How many guys are watching the Olympics? You enjoy watching the Olympics? I’ve only been able to watch a few evenings, a couple hours, but I love to watch a image bearers of God push themselves to the limit to try to be the best, to push themselves to the limit of, of the given limits that God created in them. Those who as Paul said, beat their bodies to make it do what they want, to be faster, stronger. It’s fun to see people win a gold medals, see people rewarded for their hard work. Was able to watch a few Americans win gold medals in a few events.

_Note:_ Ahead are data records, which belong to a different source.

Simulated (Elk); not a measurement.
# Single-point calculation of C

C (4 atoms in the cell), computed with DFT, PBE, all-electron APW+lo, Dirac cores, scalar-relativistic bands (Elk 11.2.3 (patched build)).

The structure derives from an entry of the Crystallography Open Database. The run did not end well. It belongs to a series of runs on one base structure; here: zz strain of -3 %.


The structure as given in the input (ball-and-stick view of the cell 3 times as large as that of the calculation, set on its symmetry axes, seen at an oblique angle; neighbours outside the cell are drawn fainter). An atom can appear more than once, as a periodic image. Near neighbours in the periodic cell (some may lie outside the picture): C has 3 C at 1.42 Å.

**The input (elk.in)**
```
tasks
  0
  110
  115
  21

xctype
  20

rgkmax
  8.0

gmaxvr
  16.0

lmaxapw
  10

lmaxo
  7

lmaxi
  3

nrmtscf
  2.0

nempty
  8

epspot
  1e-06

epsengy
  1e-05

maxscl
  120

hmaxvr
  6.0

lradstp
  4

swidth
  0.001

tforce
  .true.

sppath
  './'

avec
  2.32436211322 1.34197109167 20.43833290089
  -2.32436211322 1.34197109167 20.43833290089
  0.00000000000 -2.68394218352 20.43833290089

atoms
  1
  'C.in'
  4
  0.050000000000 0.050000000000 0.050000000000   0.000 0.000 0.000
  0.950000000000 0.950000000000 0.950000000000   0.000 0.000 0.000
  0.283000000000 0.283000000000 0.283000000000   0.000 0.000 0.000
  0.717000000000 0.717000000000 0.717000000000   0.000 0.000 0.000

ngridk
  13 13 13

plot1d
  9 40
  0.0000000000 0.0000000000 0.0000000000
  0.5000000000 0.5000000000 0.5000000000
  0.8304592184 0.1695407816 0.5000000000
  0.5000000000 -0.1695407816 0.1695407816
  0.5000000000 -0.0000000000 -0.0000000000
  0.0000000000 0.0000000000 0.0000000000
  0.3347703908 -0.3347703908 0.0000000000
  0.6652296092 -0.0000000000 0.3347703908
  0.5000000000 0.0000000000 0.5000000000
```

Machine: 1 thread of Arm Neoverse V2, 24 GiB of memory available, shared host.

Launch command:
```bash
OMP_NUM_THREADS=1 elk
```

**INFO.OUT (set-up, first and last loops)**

And as you watch some of these, if you’ve seen the medal ceremonies where they receive the gold, silver and the bronze, they’re on the podium. But what no one has ever seen in watching one of those ceremonies from the Olympics, what no one has ever seen is a gold medalist walk off of that stage after receiving that gold medal. You’ve never seen one of them walk off that stage and go to their coach and start griping about all the discipline that they put them through. I mean, can you imagine a gold medalist getting off the podium and complaining to the coach about how much he harps on him, about his form, about how many training sessions a day he put him through?

Willingness to forsake life is at the heart of the demands of The Gospel. Bret Hastings

That would never happen, why? Because that athlete has just realized what all the training in the discipline was for and that it was worth it because that athlete has his prize in hand. Now, if you rolled the clock back a couple of years, when some of these athletes are in the dregs of training, strict discipline schedules, meals, routines, eat, sleep, train with the goal years from realization, well then, it’d be far more understandable that these athletes might be complaining and griping about their coach’s training regimen. It’s too severe, it’s too strict, it’s too disciplined, it’s too hard.

Does it make any sense to be upset about training years before any more than the day you win a gold medal? Not really, it’s all about the right perspective and that’s really what this passage in Hebrews is helping us to understand. It’s all about keeping the right perspective concerning divine discipline. Because just like a coach with an athlete, God is conditioning us to win the prize. So, if you’re there Hebrews chapter 12, let’s begin in verse 1. We already a few weeks ago looked at verses 1 to 3. We’re going to go through verse 11 today, but Hebrews 12, verse 1.

Therefore, since we have so great a cloud of witnesses surrounding us, laying aside every weight in the sin which so easily entangles us, let us run with endurance the race that is set before us, fixing our eyes on Jesus, the author and perfector of faith, who for the joy said before Him, endured the cross, despising the shame, and sat down at the right hand of the throne of God. For consider Him who has endured such hostility by sinners against himself, so that you will not grow weary, fainting in heart. You have not yet resisted to the point of shedding blood in your striving against sin. And you have forgotten the exhortation which is addressed to you as sons.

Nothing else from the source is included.